“At the end of the day it’s just horses jumping sticks.”
That offhand comment from one of my colleagues stuck with me throughout the day on Sunday. Indeed, the event was just horses jumping sticks, in the same way that tennis is just a fuzzy green ball and a net; as Formula One is just cars going round a circle.
But tennis, car racing, and so many other sports have solved the puzzle of global attention in ways that show jumping hasn’t. Not yet at least. As I watched the brand new Global Champions League unfold in Miami Beach, Florida on Sunday, it was indeed horses jumping sticks. However, this version, wrapped as it was in a new, bright and alluring package did feel like several big puzzle pieces falling into place.
The Global Champions League has been trying to get off the ground for two years. Organizers of the internationally successful Global Champions Tour dreamt up the idea of a league, with team players and rankings, athlete trades and strategy, as a way to engage new fans into the sport.
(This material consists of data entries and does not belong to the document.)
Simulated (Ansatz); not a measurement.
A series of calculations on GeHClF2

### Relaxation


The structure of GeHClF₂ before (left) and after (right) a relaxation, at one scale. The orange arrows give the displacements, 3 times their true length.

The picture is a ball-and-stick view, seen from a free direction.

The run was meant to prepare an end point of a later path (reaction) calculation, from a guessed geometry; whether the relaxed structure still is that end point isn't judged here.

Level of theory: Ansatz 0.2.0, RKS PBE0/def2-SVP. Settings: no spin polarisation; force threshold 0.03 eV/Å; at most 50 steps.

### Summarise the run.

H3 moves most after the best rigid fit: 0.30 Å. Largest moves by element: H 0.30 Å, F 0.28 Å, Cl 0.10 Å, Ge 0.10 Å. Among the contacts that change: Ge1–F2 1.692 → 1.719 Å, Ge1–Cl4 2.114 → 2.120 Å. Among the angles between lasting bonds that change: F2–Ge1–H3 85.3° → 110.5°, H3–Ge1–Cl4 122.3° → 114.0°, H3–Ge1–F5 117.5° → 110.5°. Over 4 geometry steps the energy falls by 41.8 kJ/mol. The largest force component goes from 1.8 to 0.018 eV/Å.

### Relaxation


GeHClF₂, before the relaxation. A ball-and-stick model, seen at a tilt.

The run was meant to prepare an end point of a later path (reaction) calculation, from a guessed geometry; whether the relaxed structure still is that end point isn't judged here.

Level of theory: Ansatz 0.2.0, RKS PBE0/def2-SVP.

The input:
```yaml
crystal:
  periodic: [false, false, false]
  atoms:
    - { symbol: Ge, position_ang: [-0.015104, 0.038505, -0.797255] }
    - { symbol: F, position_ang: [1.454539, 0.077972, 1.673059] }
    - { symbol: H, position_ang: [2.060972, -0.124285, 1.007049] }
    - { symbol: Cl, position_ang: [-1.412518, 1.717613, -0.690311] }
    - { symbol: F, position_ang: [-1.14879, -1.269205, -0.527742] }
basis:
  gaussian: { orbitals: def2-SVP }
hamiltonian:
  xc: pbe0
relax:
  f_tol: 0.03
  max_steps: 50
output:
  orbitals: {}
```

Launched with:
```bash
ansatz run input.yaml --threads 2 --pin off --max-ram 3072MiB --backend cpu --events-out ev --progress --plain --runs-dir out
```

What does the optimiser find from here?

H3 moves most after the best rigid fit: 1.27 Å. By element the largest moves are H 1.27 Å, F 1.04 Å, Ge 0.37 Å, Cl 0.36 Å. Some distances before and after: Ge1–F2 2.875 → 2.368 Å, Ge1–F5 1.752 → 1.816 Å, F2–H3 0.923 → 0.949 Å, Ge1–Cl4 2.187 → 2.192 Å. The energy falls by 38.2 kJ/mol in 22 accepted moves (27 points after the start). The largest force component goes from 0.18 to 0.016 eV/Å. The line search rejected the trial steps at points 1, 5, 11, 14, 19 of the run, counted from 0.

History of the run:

But when they went to get their idea internationally sanctioned, strife with the Federation Equestre Internationale, the world’s governing body of equestrian sports, held up the formation of the GCL while the two sides battled it out. Late last year, the world’s highest court of sports authority, the Belgian Competition Authority, stepped in and ruled in favor of the GCL, and the game was on. (For a more thorough explanation of the conflict that delayed the GCL, see “The Great GCL Debate: Decoding the LGCT and FEI’s Epic Tug of War for the Global Champions League”).
So when dawn broke on Sunday morning and GCT staff began adding Global Champions League banners around the ring and over the ingate arch, it wasn’t without a sense of “finally.” Horses came to the ring outfitted in saddle pad and ear bonnet logo wear that coordinated with their riders’ professional jersey shirts, custom stitched with last names across the shoulders. Flashy names for the 12 GCL teams each reflect the city of a LGCT stage (Monaco Aces, Vienna Eagles, and so on, with team logos reflecting each city.) Grooms and managers were given their own jerseys too, and team members who weren’t riding donned their jerseys and came to support the effort. Team lines were crystal clear, right from the get go.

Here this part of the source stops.